As financial planning evolves, so does professional training

The Financial Planning Association of Iowa meets every other month at the Des Moines Golf and Country Club.

By Steve Dinnen

Yes, it’s lunch. But the bimonthly gatherings of the Financial Planning Association of Iowa provide more than nutrition. They also serve opportunities for the people who manage billions of dollars in client assets to develop their expertise.

Anyone can call themselves a financial planner. But the money-management industry has created a specialist, a certified financial planner. They come from diverse backgrounds, with degrees in business or finance or even home economics, and have undergone a course of study and exam offered by the Certified Financial Planner Board of Standards. Passing the test is a mark of distinction that signifies that someone is especially knowledgeable in money matters and presumably can serve a client well.

To maintain their accreditation, CFPs continue their education, just like licensed lawyers or certified public accountants. This ongoing learning can come from online sessions, conventions or, around here, luncheons that the Financial Planning Association of Iowa organizes every other month at Des Moines Golf and Country Club.

The group’s president, Tyler Conley from the West Des Moines financial planning firm Syverson Strege, said the gatherings are actually threefold affairs, with food, education and networking. “That’s where I got my job,” he said.

The training subjects rotate among five themes: taxes, retirement, insurance, investments and estate planning. The group often discusses ethics, too.
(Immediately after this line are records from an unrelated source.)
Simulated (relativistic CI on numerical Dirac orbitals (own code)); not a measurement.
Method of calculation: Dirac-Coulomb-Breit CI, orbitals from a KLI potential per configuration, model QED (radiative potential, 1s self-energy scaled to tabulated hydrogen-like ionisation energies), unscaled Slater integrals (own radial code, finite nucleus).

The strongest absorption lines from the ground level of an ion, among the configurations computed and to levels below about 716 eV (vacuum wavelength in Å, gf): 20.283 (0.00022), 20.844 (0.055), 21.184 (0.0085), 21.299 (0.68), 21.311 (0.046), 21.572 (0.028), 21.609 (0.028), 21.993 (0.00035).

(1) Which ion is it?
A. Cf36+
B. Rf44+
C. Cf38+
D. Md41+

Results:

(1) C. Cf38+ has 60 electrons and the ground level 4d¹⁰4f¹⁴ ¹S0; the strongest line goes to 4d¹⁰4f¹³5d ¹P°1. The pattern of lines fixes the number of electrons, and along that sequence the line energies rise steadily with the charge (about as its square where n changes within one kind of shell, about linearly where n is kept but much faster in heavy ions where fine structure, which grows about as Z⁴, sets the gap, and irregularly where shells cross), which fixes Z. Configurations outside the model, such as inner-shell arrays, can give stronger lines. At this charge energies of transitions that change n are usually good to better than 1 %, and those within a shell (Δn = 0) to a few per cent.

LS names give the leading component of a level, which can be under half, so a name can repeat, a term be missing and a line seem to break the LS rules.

Here are just a few of the recent topics:

  • Decumulation diversification. That’s how to draw down your assets and the impact on the Monte Carlo score, a popular modeling tool to predict the probability of a variety of outcomes when random variables are a factor.
  • Technology’s impact on aging. Financial planners are becoming longevity specialists, since most of us are living longer and need to nurture our assets.
  • Farmland values. Randy Hertz of Hertz Associates discussed investment opportunities in agricultural real estate.
  • Insurance-based risk mitigation tools.
  • Exchange-traded fund (ETF) structures.
  • Asset protection against long-term care costs.

Speakers come from a range of industries, including financial services and insurance. The best presenters are both informative and entertaining, which isn’t always easy. (Just try and put some sparkle on a 30-minute talk about draw-down diversification.)

You want your lawyer to be smart, maybe even smarter than you. So why not expect the same of people handling your money?